There are several flashpoints in the Indo-Pacific region that threaten global peace and security, and if the G20 cannot find common ground, any meaningful action in this area is unlikely
The security situation in the Indo-Pacific continues to worsen. The most dramatic shocks once again concern Taiwan. As usual, both sides blame the other and claim merely to be responding to provocations. The United States and other democratic supporters of Taiwan are growing more concerned by a shifting military balance of power in China’s favour and by increasingly strident Chinese rhetoric about the necessity and inevitability of Taiwan’s ‘reunification’ with the People’s Republic. China blames the US and its allies for encouraging Taiwanese ‘separatism’ through statements and actions that appear to indicate a wavering commitment to the ‘One China’ principle. Foremost among these were US Speaker of the House of Representatives Nancy Pelosi’s trip to Taiwan on 2 August 2022, and President Joe Biden’s repeated assertions that the US would come to Taiwan’s defence if attacked – an apparent deviation from Washington’s long-standing policy of strategic ambiguity. Pelosi’s trip was not unprecedented – Speaker Newt Gingrich visited Taiwan in 1997 – but China’s dramatic reaction was. For almost a week, China practised blockade techniques and fired missiles into the seas around Taiwan, in one case almost directly overflying Taipei.

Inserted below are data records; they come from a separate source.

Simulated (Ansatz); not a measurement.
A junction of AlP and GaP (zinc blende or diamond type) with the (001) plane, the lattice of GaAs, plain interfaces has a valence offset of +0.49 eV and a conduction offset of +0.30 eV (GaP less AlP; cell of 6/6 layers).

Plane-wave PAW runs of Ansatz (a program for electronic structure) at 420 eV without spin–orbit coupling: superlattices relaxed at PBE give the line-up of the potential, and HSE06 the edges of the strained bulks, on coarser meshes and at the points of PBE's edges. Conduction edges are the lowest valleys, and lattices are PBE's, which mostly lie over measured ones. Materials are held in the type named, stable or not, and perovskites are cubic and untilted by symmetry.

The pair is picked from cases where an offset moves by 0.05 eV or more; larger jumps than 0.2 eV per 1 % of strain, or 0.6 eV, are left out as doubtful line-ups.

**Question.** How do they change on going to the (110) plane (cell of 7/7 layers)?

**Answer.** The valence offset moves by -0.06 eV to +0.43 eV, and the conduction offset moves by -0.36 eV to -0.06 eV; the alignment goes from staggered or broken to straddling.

Taiwan is a dangerous flashpoint not merely because both sides believe it is reacting to the other’s provocations, nor because their interests are diametrically opposed. It is also profoundly emotional. International crises are difficult enough to manage when heads are cool.
Another dramatic shock is extraregional but will likely have important regional implications: Russia’s ill-fated invasion of Ukraine. This ‘special military operation’ took place shortly after Chinese president Xi Jinping and Russian president Vladimir Putin declared that their strategic partnership had “no limits”, signalling a further shift in the global balance of power in favour of China, Russia and authoritarianism more generally. But with Russia’s military flailing in Ukraine and the Russian economy cut off from both the global financial system and vital supply chains, it appears as though China has hitched its wagon to a power in rapid decline. Meanwhile, the stellar performance of the highly motivated Ukrainian military in defending its homeland against an irredentist authoritarian predator has surely encouraged Taiwan and discouraged Chinese military planners. But Indo-Pacific responses to Russia’s war on Ukraine display a worrying lack of solidarity. The only Asian countries to sanction Russia have been Japan, Singapore, South Korea and Taiwan. India’s historical and economic linkages to Russia have led it to equivocate. And Indonesia’s President Joko Widowo, the chair of the G20 this year, who visited Ukraine and Russia in early summer, has signalled a strong desire not to alienate Putin ahead of the Bali Summit.
Other flashpoints in the Indo-Pacific continue to simmer.
Responding to the election of a conservative president in South Korea, Yoon Suk-yeol, and reenergised military cooperation between the US and South Korea, North Korea has ramped up ballistic missile tests and appears ready to resume underground nuclear testing. United Nations Security Council resolutions and sanctions have had little deterrent or inhibiting effect.
The South China Sea remains similarly volatile. With China continuing to insist that it has ‘historical rights’ inconsistent with the UN Convention on the Law of the Sea and refusing to recognise the validity of the 2016 Philippines Arbitration Tribunal award, there is little room for progress on maritime disputes – and none at all for progress on territorial disputes, which are beyond the remit of UNCLOS. Nor has there been any visible progress in the quest for a code of conduct between China and the Association of Southeast Asian Nations. The US and others have ramped up pressure on China, most notably through stepped-up Freedom of Navigation Operations designed to demonstrate non-recognition of China’s ‘excessive’ maritime claims. These, of course, increase the risks of potentially dangerous conflicts, such as the 2001 Hainan Island and 2009 USS Impeccable incidents. These dangers are amplified by mutual misperceptions. Far from seeking to exert control over the South China Sea, for example, Beijing is attempting to recover from a series of its self-inflicted setbacks, its flexibility limited by the exigency of having to cater to a mobilised, nationalistic domestic audience, to which it cannot afford to admit error or legal defeat. And in conducting freedom of navigation operations, the US is not seeking to assert hegemony or contain China, but merely to uphold the rules-based international order.
It will be interesting to see whether the G20 will make any meaningful statement on Indo-Pacific security at the Bali Summit. One is surely needed to calm the waters. But don’t bet on it. And buckle up for 2023.